The rocks of the Main Zone and the upper parts of the Critical Zone underlie the Mphahlele project. The main structural controls of the northern parts of the Eastern Limb are the Wonderkop and Dwarsrand faults which traverse the Mphahlele project. East of the project, in the vicinity of the Lebowa Platinum Mine (previously known as Atok), the igneous stratigraphy is shallow dipping with a northwesterly strike. West of the faulted region, the Critical Zone trends east-west and on the Mphahlele project dips at an average of 51°, which increases to near vertical, 20 km to the west at Lonmin Platinum’s Limpopo mine.

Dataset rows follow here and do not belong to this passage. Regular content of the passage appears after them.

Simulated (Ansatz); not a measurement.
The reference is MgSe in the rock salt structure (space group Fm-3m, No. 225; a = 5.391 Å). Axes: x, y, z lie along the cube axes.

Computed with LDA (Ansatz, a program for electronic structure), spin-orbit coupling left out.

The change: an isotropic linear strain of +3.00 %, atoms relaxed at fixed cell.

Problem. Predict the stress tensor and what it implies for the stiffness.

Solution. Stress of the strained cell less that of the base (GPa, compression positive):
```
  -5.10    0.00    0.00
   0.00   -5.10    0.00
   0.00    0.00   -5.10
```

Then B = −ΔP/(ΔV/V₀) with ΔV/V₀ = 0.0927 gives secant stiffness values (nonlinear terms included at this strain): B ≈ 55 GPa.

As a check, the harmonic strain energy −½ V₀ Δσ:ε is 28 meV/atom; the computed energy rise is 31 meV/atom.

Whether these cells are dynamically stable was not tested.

The main Mineral Resource block of the Mphahlele project is underlain by the Main Zone and the Critical Zone of the RLS. There are no outcrops of either reef because a large alluvial fan emanating from the hills of Transvaal sediments to the north covers the Critical Zone on the Mphahlele project. Aeromagnetic data indicate that the MR and the UG2 continue for an estimated strike length of almost 8 km through the Mphahlele area and terminate to the east against floor lithologies of Magaliesberg Quartzite that have been dragged against the Wonderkop Fault.
The two reefs are separated on average by 120 m of stratigraphy (190 m vertical separation). The lateral extent of both reef horizons within the project area is approximately 8 km along strike, and have been modelled over a vertical extent of approximately 2 km. The depth extent of the reefs has not been limited by drilling and is open at depth.
Both the MR and UG2 exhibit disturbances that include potholing and the intrusion of pegmatoid, Iron-Rich Ultramafic Pegmatoids (IRUPs) and serpentinized harzburgite bodies. The main harzburgite intrusion has not been intersected by drilling but the smaller apophyses emanating from this severely affect the MR.
The major sulfide minerals present are pyrrhotite, pentlandite, chalcopyrite and pyrite with base metal sulfides (bornite, chalcocite, digenite, covellite, violarite and bravoite) in some areas. PGMs in the MR are contained within a complex set of minerals including the arsenide species, sperrylite (PtAs2) and the sulfide species, braggite (Pt,Pd,Ni S), laurite (PdS2) and cooperite (PtS), as well as tellurium and bismuth bearing minerals such as michnerite (Pd,Pt)BiTe, merenskyite (Pd,Pt)(Te,Bi)2 and moncheite (Pt,Pd)(Te,Bi)2.
Merensky Reef Layer
The MR occurs within the 3 m to 6 m thick feldspathic pyroxenite layer (the Merensky Pyroxenite), between a hangingwall of norite-anorthosite and a footwall of norite. Two thin chromitite stringers are present; an upper stringer, 20 cm to 25 cm from the hangingwall contact, and a lower stringer on or just above the basal contact. Both chromitite stringers are typically discontinuous, unlike in other areas of the BC.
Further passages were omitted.